This thread has been locked.

If you have a related question, please click the "Ask a related question" button in the top right corner. The newly created question will be automatically linked to this question.

[FAQ] TDA4VM: Why does my board enter an abort state after running my application for a long time?

Part Number: TDA4VM
Other Parts Discussed in Thread: SYSBIOS

I am running my deep learning application on a custom board for a very long time, but after 2 to 48 hours the deep learning application hangs/freezes and enters an abort state while running code in C7x. I tried running the application on a TI EVM but we also see the same issue. How can we debug?

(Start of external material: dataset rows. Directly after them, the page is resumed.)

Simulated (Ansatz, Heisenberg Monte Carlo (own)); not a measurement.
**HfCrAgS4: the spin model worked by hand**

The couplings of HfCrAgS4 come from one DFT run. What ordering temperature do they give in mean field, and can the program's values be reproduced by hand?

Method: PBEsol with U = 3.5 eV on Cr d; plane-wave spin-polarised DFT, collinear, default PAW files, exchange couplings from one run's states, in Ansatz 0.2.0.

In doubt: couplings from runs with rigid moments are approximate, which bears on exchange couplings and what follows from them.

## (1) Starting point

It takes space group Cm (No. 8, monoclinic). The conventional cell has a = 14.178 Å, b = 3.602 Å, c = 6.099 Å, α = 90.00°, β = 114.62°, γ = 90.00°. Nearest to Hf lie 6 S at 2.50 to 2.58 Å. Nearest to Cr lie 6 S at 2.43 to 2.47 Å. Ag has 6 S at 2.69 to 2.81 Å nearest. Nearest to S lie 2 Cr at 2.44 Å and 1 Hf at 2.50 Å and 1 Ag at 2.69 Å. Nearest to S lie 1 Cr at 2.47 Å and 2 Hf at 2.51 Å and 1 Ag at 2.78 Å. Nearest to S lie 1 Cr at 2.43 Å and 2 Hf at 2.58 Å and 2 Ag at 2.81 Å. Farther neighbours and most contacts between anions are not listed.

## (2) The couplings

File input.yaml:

  • We have found two issues that could cause boards that use TDA4VM to enter an abort state. They are:

    1. Issues with the board design, especially with the PDN
    2. Using an undertested chip that has not been tested with production level test program

    Here are the steps to handle similar issues:

    1. Try running the application on different boards including TI EVM. If some boards fail but other pass long duration test case, then it is most likely an issue with the chip.
    2. If using a custom board, get your schematic reviewed by TI. This process can be done through a local FAE.
    3. Get die ID of the chip using the following commands and create a new E2E thread by clicking "Ask a related question" and post the die ID. TI will be able to internally determine what version of testing program was used for the chip, but this process will take 1 to 2 weeks.
      1. devmem2 0x43000020 – for die id 0
      2. devmem2 0x43000024 – for die id 1
      3. devmem2 0x43000028 – for die id 2
      4. devmem2 0x4300002C – for die id 3
    4. While waiting for schematic review and die ID analysis, set up CCS by following documentation: software-dl.ti.com/.../ccs_setup_j721e.html
    5. In the past, we observed C7x to be the root cause of a system abort. To determine whether behavior is similar, load symbols for C7x in CCS and set breakpoint at ti_sysbios_family_c7x_Exception_dispatch__E and compare following register values:
      1. IERR (if 0x0800, then means Streaming Engine exception)
      2. IEAR (if 0xAB31B308, then this could be an address within the function MMALIB_CNN_convolve_row_ixX_ixX_oxX_exec_ci. This could be different)
      3. SE0_FSR (if 0x01005, means parity error)
    6. Reduce C7x speed using k3conf set clock 15 0 500000000. This halves C7x speed/performance, but in our past tests we have found that halving the speed of C7x will work around the issue tracking. If this does not work, then it is very likely that the issue is not the same as the one observed in the past.

    In the end, we were able to fix the abort issue after long duration by making improvements to the custom board and switching out the chip used on the board with a newer one.

    Regards,

    Takuma